I’ve worked on several projects where we’re applying some natural language processing techniques on responses to open-ended survey items. Typically this means putting them into categories—either following a pre-existing coding scheme or by creating a new one with unsupervised learning. Through these experiences, I’ve developed a few principles for working on these types of problems.

Put Yourself Out Of Business

There’s not a project I’ve been on where my recommendation wasn’t “If you want better data, turn this open-ended question into a close-ended question that asks about the specific thing you care about.”

One example of how this shows up is that a question often asks for strengths and weaknesses of some topic. Usually this is followed someone mentioning they need to do “sentiment analysis” to pull apart the strengths and weaknesses from a single long response. One option in this scenario is to split this apart into two questions, one about strengths and one about weaknesses. This way, you can extract the specific strengths and weaknesses and not have to identify which part of the response is a strength of a weakness. The best thing to do is to convert this into a close ended response that operates like a rubric with a scaled response.

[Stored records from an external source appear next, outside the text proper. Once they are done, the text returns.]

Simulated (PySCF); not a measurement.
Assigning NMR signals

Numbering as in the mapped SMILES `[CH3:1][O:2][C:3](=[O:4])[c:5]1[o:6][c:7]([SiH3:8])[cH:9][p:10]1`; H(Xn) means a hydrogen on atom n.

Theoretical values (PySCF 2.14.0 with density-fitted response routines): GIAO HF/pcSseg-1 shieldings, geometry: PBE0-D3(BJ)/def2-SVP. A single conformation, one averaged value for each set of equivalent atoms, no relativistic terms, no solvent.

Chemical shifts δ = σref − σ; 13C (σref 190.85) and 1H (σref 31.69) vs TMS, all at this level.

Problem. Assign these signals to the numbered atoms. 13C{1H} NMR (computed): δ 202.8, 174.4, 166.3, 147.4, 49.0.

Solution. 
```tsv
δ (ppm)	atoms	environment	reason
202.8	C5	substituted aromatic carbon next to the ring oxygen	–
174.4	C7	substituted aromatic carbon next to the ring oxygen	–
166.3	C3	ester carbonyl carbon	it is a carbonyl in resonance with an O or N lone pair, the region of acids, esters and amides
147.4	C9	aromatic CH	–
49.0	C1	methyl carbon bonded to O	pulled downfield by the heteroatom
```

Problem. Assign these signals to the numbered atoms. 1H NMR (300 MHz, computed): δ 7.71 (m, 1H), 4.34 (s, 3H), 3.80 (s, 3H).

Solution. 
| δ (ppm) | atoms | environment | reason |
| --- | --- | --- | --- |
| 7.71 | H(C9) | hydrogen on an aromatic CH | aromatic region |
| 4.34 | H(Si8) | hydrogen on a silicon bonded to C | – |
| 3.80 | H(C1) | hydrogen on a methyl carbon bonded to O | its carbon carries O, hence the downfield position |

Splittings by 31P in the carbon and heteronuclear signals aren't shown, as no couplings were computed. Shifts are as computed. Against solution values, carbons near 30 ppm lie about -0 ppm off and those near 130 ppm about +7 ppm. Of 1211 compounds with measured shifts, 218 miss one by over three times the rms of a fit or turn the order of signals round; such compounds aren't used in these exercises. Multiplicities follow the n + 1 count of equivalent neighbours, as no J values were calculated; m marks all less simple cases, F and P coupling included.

Question Development is Critical

I was on a project where one version of the survey asked a question about a process was “disrupted”, and another version asked about how a process was “affected”. The goal was to compare responses from those who answered toe “disruptions” version of the question to those who answered the “affect” version. The challenge was that there are several things that might “affect” the process but not be “disruptions”, and use of the word “disruption” can anchor folks into

In this case, combining NLP/ML with cognitive interviewing and question design is a powerful tool—questions that are difficult to structure with supervised or unsupervised methods (i.e. via labeling or clustering) are could be that way because of a wide variety of interpretations of the question itself.

In addition to question writing for respondent understanding, there’s also writing an open-ended question that is easy to analyze requires fine-tuning the specificity of what you ask for and providing a “template” for how a respondent should answer. Asking for something too broad (e.g. “What are your thoughts about dogs?") means that both the semantic aspects of a response are going to have high variability, but also the grammatical aspects of the response are going to have high variability. Usually you care most about the semantic aspects, but often models pick up on grammatical artifacts, so you want to reduce the grammatical variation as much as possible.

The best way I’ve seen to do this is to word the question with an implicit response length. For example, on an employee survey I worked on our open-ended question was “What is the most important change [COMPANY] could make to improve your experience working here?” While this doesn’t limit a respondent from providing multiple changes or writing a litany of gripes, it does nudge the respondent to think of one most important thing. Another way to help frame the response is to structure the question as a fill-in-the-blank, e.g. “The most important change [COMPANY] could make to improve my experience is _____”.

Think Hard about Question Blocks

Often times a series of questions will appear in a question block: a group of questions that cover the same topic. If these questions are open-ended, respondents can “meld” their responses together across questions. Remember, you’ve got a human on the other side whose goal is to get through the survey as quickly as possible while providing reasonable information.

If you start the block by asking a broad question, one thing respondents may do is respond to a later question with some variation of “see previous”. For example, if your first question asks “how are you feeling today?”, the respondent answers with some variation of “good, I have a feeling of satisfaction”, and a second question asks “What positive feelings are you having today?”, saying “see above” makes sense. In this case, you might need to provide instructions. Here’s a few ideas: Instruct the user to copy/paste their response from above, instruct them to use “see above” with a specific question id like “See Previous: Q26”, or instruct them to read the whole question block first to understand the topic, then answer the most specific questions first.

The other complicating factor is the order of the questions. This is because of anchoring and priming. The order in which a respondent proceeds through the questions means that the interpretation and response to each question is influenced by prior questions. In addition, priming means that you can solicit certain responses by the question text alone—commonly by including examples in the question text. If you include examples in your question text, it might make a better close-ended question, lest all your open-ended responses just include the examples you included in the question stem.

Summary & Recommendations

  • If there are consistent patterns in open-ended responses you care about, convert those to close-ended questions
  • Consult with the other experts on your team when developing questions, being sure to deliver your recommendations on what makes a good question for analysis
  • You need to understand the relationship of any open-ended questions to the other questions in the survey, especially within the same block. The respondent will make their own inferences about how they should answer questions—be explicit in how you would like them to respond if they’re providing redundant information.